100,000 cubic yards of contaminated sediment and soil removed will be disposed of off-site “at an existing TSCA-approved disposal facility or RCRA hazardous waste landfill or a landfill permitted by the receiving state to accept PCB remediation wastes, depending on the contaminant levels and waste classifications.” That is only 10% and many asked, “why not more?”

Kenny and others felt strongly that rail was the preferred mode of transport and that material excavated from the river, riverbank, and floodplain should be placed adjacent to appropriately located rail staging areas and not trucked all over.

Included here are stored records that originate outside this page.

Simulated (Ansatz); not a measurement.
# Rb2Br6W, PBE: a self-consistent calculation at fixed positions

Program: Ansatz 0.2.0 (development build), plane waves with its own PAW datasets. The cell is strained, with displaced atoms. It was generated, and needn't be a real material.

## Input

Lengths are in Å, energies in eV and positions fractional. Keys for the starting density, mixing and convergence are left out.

Lee Select Board Chair Robert Jones read a letter from Parker F. Rodriguez, attorney, Housatonic Railroad Company, that stated flatly statistics used by GE to support an argument that trucks were cheaper and more flexible than train transport was disingenuous. 

There were three Stockbridge residents who spoke: Kenny, Patrick White, and Denny Alsop. Alsop presented a petition with over 2000 signatures opposing truck transport.

Comments continued an hour beyond the scheduled end of meeting (8:30pm). None were supportive of the GE plan for transporting the PCB material through village streets by truck.

However, GE stated clearly, there was a court-ordered agreement to remediate the situation for which GE was responsible and GE was going to follow it. GE did not mention the parts of the agreement left open to negotiate — for example truck vs train transport.